A review by mrericsully
Love Wins: A Book about Heaven, Hell, and the Fate of Every Person Who Ever Lived by Rob Bell

1.0

After reading Preston Sprinkle's "Fight" I decided I was going to read more of his books. One of his books "Erasing Hell" is a response to this book. So, I figured I'd read this book first. There are a few verses that he cites that he raises good, genuine questions. However, lots of scripture is cited without ever being quoted, and much of it is taken out of context. Furthermore, he ignores a lot of inconvenient passages that refute his stance. He also ignores a lot of verses that refer to Hell figuratively or metaphorically. If you cherry picking enough you can support almost any position. One of his main flaws is that he pays attention to fallen human examples of Christian faith- then criticizes them as if they are real representations of Christ. Like many atheists, he has a problem with the holiness, sovereignty, and authority of God. And so he dictates to God what God must do, or what the right thing to do is from human perspective. To me this is one of the many reasons why I am not Armenian, and lean more on the doctrine of predestination, rather than free will. I will concede that there are a few passages that deserve further study because they are complicated, but as one of my pastor's was fond of saying "You can't just say thus says Scripture, unless you back it up with and it also says, and it also says, and it also says." In other words you can't base all your theology off of one verse you have to interpret that verse in context of the rest of the Bible. Admittedly, I do agree with the author that Christian faith should be something more than just "fire insurance", or is he calls it an "escape ticket", but I just agree him about the conclusion he then draws. He does not adequately address what happens to those who intentionally and repeatedly reject God. He doesn't really focus on the other side of eternity, that is Heaven and how to handle the passages that talk about it. And he only briefly mentioned the criticism of "what's the point of Christ, the cross, and faith if everyone is going to be saved and redeemed".

I do remember in college being asked to respond to an article where a pastor/theologian came to the conclusion that Hell was a literal second death, that is that the soul/spirit is destroyed at the judgment and so there is no continuation of the judgment, no consequence, nor a Hell. I wrote a critique of the paper as I was asked to do, but I concluded with the idea that I wasn't sure why it mattered so much here in this life. Plenty of Christians have focused wrongly on the idea that the Christian faith is about avoiding hell. Certainly on this side of eternity we can't be dogmatic about things that just have not come, that scripture does not fully illuminate. Despite losing points in that paper, I'm still not sure I agree with my professor that the exact consequence of hell matters as much as the mere idea that there is a consequence. I don't regret reading book, but I certainly don't agree with it beyond the minor exceptions I noted above. I am interested to move on to Preston Sprinkle's book and see how he handles the tricky passages that were noted.

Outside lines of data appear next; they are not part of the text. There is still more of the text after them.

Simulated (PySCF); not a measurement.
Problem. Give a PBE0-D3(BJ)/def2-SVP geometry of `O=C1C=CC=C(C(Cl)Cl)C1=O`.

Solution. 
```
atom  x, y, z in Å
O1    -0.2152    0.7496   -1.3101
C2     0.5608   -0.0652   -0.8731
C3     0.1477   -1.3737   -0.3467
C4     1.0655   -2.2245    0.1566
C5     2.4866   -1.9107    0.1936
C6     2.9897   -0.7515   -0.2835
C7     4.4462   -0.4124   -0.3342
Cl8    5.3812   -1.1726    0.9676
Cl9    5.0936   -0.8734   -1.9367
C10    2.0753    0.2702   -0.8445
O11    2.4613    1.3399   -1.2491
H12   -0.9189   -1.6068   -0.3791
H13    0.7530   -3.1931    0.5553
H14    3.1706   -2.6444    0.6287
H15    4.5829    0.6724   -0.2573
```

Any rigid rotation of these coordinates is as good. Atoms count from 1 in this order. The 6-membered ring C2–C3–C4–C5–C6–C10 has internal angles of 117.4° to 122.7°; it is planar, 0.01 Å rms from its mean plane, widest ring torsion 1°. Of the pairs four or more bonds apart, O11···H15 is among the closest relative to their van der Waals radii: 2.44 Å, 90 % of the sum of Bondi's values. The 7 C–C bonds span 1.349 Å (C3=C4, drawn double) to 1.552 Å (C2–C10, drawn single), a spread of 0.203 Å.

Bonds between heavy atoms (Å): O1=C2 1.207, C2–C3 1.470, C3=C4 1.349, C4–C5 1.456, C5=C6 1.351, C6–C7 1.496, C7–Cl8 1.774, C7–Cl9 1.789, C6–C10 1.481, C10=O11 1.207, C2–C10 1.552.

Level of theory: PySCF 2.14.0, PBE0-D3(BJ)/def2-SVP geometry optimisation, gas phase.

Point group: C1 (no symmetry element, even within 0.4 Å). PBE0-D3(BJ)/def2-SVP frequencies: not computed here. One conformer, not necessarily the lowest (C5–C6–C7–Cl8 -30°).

Lastly, I have listened to literally hundreds of audiobooks, and this one was just poorly produced. Normally I don't love it when the author reads the book, unless the author is a professional public speaker- he is and so that part didn't bug me. There were way too many places where he tried to adapt the print book to be an audiobook and yet failed to do so in other parts. The description of a few images was very clunky, and the transition between chapters was horrendous. It was obvious to me that this was a very low budget production, probably because many wanted to avoid being associated with the book since it stances so radical.